Wednesday, November 30, 2011


"Even the sword", 'Abdu'l-Baha is reported to have said, while in the West, "is no test to the Persian believers. They are given a chance to recant; they cry out instead: 'Ya Baha'u'l-Abha!' Then the sword is raised," - He shot up His arm as though brandishing a sword - "they cry out all the more 'Ya Baha'u'l-Abha!' But some of the people here are tested if I don't say 'How do you do?'"

There is something profound about this amusing story, as one would only expect.

I mean, look at it: He is describing the profound tests that the believers in Iran had to face, and still face. And yet, when He was in the West, there are many stories of stalwart believers, heroes of our Faith, who suffered from what I can only call panic attacks if He didn't look at them in the morning and say, "How are you?" He was busy, far busier than I can ever imagine being, and He gave so much of both His time and His Self. Surely we could forgive Him for paying attention to those who seemed to be far more in need of His attention.

But I don't think that He was criticizing anyone in particular. I think He was, instead, teaching us a lesson. Or, at least, trying to.

You see, it may just be me, but I think that religion here in the West is kind of strange. It seems that we struggle to believe that God loves us.

In Persia, they not only accept that God loves them, they were able to see firsthand that love in the Person of Baha'u'llah. They were so fully and completely committed to the Faith that they were ready to die for it. That is where they were at. Their test was that others couldn't accept their belief, but they knew that there was nothing that they could do about that, except pray.

But here, in the West, we still haven't quite believed that God could possibly love us.

This, in a sense, seems natural, for in the West we are so far from the point of origin, the cradle of the Faith. We haven't seen a Messenger here. But there, they could not deny it, for He was right in their midst. They could feel His love, see it. It was very real to them.

Perhaps that is one of the reasons why the Master's visit here is considered so important. When He was a prisoner, there were only a few people who were able to make the journey over there to actually be in His presence. They brought back such wonderful stories, but they couldn't convey what it actually felt like to be in His presence. They tried, and it is wonderful to read what they described, but it still fails to convey the reality. It is, in a way, like that fourth Valley that I've been having trouble writing about. Words just fail to convey. "The pen groaneth and the ink sheddeth tears..."

When He was here, all the friends were able to see, and feel, what it was like to be with One Who was that spiritual. We began to get a taste of what it was like to be in the presence of a Manifestation of God, even though the Master was not a Manifestation. But it was far more than we had ever seen. "For wide as is the gulf that separates 'Abdu'l-Bahá from Him Who is the Source of an independent Revelation," says Shoghi Effendi of this experience, "it can never be regarded as commensurate with the greater distance that stands between Him Who is the Center of the Covenant and His ministers who are to carry on His work, whatever be their name, their rank, their functions or their future achievements."

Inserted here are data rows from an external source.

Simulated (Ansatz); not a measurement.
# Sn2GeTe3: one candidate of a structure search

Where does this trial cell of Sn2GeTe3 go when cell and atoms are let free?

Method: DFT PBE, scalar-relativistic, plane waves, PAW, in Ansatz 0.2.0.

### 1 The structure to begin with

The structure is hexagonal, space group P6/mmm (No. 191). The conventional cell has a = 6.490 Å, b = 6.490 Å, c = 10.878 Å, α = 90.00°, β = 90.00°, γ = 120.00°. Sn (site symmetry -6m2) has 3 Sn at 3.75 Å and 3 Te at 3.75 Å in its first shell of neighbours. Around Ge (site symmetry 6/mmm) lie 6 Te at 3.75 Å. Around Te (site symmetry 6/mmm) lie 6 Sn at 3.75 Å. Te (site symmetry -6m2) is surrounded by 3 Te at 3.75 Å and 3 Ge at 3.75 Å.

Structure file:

All this just to say how much awe I feel for the friends in Iran, how important I think the Master's visit to the West was, and how pathetic I am when I think about complaining of something in my life.

I guess I better go and do the vacuuming.

1 comment:

  1. Due to some wonkiness with the dating, this got published about a month ago, according to the dating system here. And so, I discovered that after someone posted a comment. Here is the comment reposted, as the switch to the propoer date didn't carry the comment:

    Kevin J Rice said:

    Prophets, or Saviors, or people inspired and guided by God, are perhaps here in the West, but we don't see them. As the movie 'Canadian Bacon' described, they are as Canadians: "They Walk Among Us, Undetected!" It is for us to see the signs of peace, the ways of the Creator, the compassion of these people and become Inspired by them. We must be willing to see, to be open to the thought, we must be humble, and this is not typically our way, our mode of living. It is a challenge easily forgotten and regretfully remembered and forgotten again and remembered again, as we the fallible beings we are, stumble through life.